In this second instalment on how to reuse an old digital photo frame with a Pi Zero OTG and get it to be a bit more useful and interactive.
I am going to use a number of boards and gizmos to transform the digital frame into a digital Kiosk. The end goal is for a series of pictures onto the frame and get them played in a slide show on a regular base to show information downloaded and chosen by the Pi Zero.
So in the end I could have the Kiosk showing the BBC news, the weather page, my Google calendar, etc.
What do we need
Well we know with need a Pi Zero and a digital photo frame; it says that in the title.
But let’s be more specific:
- Pi Zero v1.3 (the one with the CSI)
- Digital Photo Frame with auto play function
- enc28j60 add on board. Mine is Mikroelektronika’s but others will do just fine
- A Pi Camera. I used the new version courtesy of Pi Supply
- Raspberry Pi Camera Mount from Pimoroni
- An LDR
- Voltage regulator 3V3 LF33CV3. Got mine from Bitsbox
- Bright Pi from PiSupply
- Debug Clip from Ryanteck
- RasP.iO Portsplus from RasPi.TV
Putting it all together
The biggest problem when using OTG with a Pi Zero is that you loose the possibility to connect the Pi to your LAN let alone the internet where the most interesting stuff is.

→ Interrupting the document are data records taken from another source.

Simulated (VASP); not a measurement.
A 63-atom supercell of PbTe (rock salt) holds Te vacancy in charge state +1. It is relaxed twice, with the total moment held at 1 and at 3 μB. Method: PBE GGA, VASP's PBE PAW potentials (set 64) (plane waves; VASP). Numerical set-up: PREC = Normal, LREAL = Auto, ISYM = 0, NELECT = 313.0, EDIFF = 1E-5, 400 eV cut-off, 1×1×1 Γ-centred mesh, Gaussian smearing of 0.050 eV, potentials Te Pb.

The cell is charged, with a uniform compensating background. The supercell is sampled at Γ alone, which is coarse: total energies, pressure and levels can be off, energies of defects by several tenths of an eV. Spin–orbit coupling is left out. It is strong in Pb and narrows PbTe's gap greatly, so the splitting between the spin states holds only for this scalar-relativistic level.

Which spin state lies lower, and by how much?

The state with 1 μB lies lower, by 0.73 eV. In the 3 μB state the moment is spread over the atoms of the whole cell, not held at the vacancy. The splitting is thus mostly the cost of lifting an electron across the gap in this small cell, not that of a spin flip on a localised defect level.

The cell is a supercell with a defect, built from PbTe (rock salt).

We solve the problem by using a enc82j60 based board which provides Ethernet via SPI. You can find a rather detailed article from Alex on his website RasPi.Tv
The 3V3 rail from the Pi has limited amperage that’s why I have included a regulator to be connected to the 5V rail and power the enc82j60 board.
In the picture below you can see how things get connected to the GPIO.
I have also used Ryanteck Debug Clip which I have slightly modified by soldering a pass through header that allows me to have serial debug and access the whole of my GPIO for the enc28j60 and my Bright Pi from PiSupply
having the additional header allows me to remove the Debug Clip and easily painlessly re-plug all the connections to the Pi.
Here are the relevant parts of the changes required to the standard Raspbian configuration in order to enable the Ethernet board, the Bright Pi, the OTG mass storage, ——
Thankfully the latest Raspbian has made OTG a lot simpler to setup. As you start you OS up update it to the latest release.
sudo apt-get update && sudo apt-get upgrade
Make sure to enable SPI and I2C at boot. SPI is needed for the Ethernet enc82j60 and I2C for the Bright Pi.
in /boot/config.txt add these lines
The first is for the OTG, the second for the enc28j60. Depending on the board you’ll get you can change the speed to higher, check the clock installed to know the maximum speed you can get.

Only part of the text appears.